Although neither Martin nor NASFAA were accused of any wrongdoing themselves, the student loan scandal left the financial aid profession and its chief association bruised and battered. So when NASFAA announced in July 2007 that Martin would retire, it is not surprising that the written job specification drafted by Korn/Ferry and the search committee included "highest levels of ethics and integrity" among the personal characteristics sought in the ideal candidate to replace him.
Fighting the Last War
When many organizations make major decisions, including choosing a new leader, there's a tendency for them to react strongly to what has come before, and go in an opposite direction.
By all accounts, as NASFAA searched for a successor to Martin, it sought, as one person familiar with the search put it, "the anti-Dallas." Martin was a financial aid expert, intimately familiar with technical details and able to analyze federal policies and explain them not only to NASFAA's members but to the broader higher education public. Where Martin, and by extension, NASFAA, was seen as less successful was as an advocate in Washington higher education policy circles; the association's influence on Capitol Hill had waned in his later years, a change made worse by the association's entanglement in the student loan controversy.
In replacing Martin, say many people in and around NASFAA, the organization sought someone who could "play with the big boys," as one put it (referring to Washington's president-led higher education associations), someone with political savvy who could have influence on Capitol Hill, and someone who could "shake things up" at an association that had been led by one person for 32 years and was arguably stuck in its ways. (What seemed not to be important was familiarity with financial aid -- apart from listing the name and describing the purpose of NASFAA, the job description did not mention the words "financial aid" at all.)
"We were looking for someone who could elevate NASFAA from being technicians to someone who could be at the table," says Fowler, the Michigan financial aid director.
As is the case in most executive searches at private entities, virtually all of the work occurred out of the public eye, so piecing together what happened -- what sorts of candidates applied, what criteria the search committee and search firm used to sort and select among them, etc. -- is difficult. Apart from a prepared statement, NASFAA administrators declined to talk about the search, and most members of its search and executive committees also chose not to be interviewed for this article.
Ingersoll, the Korn/Ferry consultant, filled in some of the gaps. He said that Day had applied for the position rather than having been nominated or approached by NASFAA (although Day had been on the consultant's list of potential candidates to contact); Day had been actively searching for a job during the previous year, having been among the finalists (but not chosen) to lead the North Carolina Community College System, Community College of Allegheny County, Community College of Rhode Island, and the California Community Colleges Chancellor's Office (on an interim basis).

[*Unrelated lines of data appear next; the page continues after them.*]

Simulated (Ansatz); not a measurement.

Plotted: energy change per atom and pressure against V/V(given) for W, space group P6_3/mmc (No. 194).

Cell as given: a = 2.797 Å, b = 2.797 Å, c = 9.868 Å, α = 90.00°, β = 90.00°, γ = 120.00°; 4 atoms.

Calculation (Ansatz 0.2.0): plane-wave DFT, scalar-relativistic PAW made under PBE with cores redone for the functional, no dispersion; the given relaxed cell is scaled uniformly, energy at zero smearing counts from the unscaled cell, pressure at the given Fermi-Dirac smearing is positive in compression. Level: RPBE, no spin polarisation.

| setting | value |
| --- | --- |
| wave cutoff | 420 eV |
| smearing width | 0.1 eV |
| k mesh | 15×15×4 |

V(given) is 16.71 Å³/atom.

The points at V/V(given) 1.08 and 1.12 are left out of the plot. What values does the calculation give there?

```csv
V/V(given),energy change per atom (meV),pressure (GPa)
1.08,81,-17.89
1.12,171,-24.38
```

And while Day had some ties to Korn/Ferry -- the chairman of the board of the City College of San Francisco's foundation while Day was president was Eunice Azzani, a Korn/Ferry managing director -- there was "no Korn/Ferry connection to getting him into the search," Ingersoll said. (Azzani did call Ingersoll after Day was already a finalist to praise him and suggest other references, Ingersoll said.)
Who Knew What, and When
As they weighed candidates for the presidency late in 2007, those involved in the NASFAA search process obviously could not have known that Phil Day would end up being charged with breaking state fund raising laws in mid-2009. But was there enough information available that could or should have scared them off?
On April 6, 2007, the San Francisco Chronicle reported that an assistant vice chancellor under Day at City College of San Francisco had allegedly steered a company's $10,000 rent payment to a political action committee that was promoting a bond measure for the college in 2005. The payment was one of at least four corporate donations to the bond campaign, the San Francisco newspaper reported, that came within days of their contributors having negotiated contracts with the community college, donations that appeared to violate state laws barring the spending of taxpayer funds on political campaigns and of misappropriation of public funds.
While the article did not allege that Day had been directly involved in wrongdoing, it did document his involvement in the awarding of some of the initial contracts, and quoted him as acknowledging that the business owners, some of whom were friends of his, had asked how they might help the bond campaign.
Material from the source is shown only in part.